TUES 23 OCT, 6PM - 7:30PM

A recent estimate of taonga overseas in museum collections starts at 16,000. These treasures primarily date to pre-1900, and are rich and diverse, yet knowledge about them remains elusive. As many museums globally start to engage with indigenous communities, how can there be any semblance of weaving together people and taonga when there is no kanohi-ki-te-kanohi/face-to-face? This talk will provide some insight into the nature of some collections in Europe, England and the US, and discuss some of the ways in which we as researchers can help with this re-engagement. Collections discussed will include those at the Pigorini (Rome), British Museum (London), Metropolitan Museum (New York), Smithsonian (Washington DC), and Field Museum (Chicago).

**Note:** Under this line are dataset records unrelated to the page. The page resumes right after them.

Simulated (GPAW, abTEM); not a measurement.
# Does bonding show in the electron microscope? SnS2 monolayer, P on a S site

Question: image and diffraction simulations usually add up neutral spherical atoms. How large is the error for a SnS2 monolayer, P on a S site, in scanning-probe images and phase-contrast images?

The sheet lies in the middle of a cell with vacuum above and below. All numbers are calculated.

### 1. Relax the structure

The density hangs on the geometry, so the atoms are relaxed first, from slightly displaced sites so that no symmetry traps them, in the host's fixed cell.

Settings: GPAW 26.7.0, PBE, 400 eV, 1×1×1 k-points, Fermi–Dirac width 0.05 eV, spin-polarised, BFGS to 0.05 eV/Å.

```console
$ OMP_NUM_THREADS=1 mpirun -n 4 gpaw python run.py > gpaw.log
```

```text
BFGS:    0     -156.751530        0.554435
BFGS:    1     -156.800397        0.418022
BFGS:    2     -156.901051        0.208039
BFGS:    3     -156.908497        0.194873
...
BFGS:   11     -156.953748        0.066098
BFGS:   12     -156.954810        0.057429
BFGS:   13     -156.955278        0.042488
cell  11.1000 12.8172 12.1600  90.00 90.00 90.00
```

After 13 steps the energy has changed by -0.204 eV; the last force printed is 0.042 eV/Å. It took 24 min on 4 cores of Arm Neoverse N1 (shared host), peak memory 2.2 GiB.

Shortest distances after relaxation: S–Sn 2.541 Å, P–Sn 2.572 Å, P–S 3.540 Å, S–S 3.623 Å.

Dr Ngarino Ellis (Ngāpuhi, Ngāti Porou) has been researching and teaching about Māori art and architecture for the past 20 years. Her book A Whakapapa of Tradition: One Hundred Years of Ngāti Porou Carving 1830-1930 (2016) won three awards including Best First Book (Ockhams) and Best Māori Art Book (Ngā Kupu Ora Māori Book Awards). She is completing, with Professor Deidre Brown, a book manuscript funded by the Royal Marsden Fund entitled ‘Toi Te Mana: A History of Indigenous Art from Aotearoa New Zealand.’ Her teaching included Art Crime, Gender and Indigenous Peoples and Museums.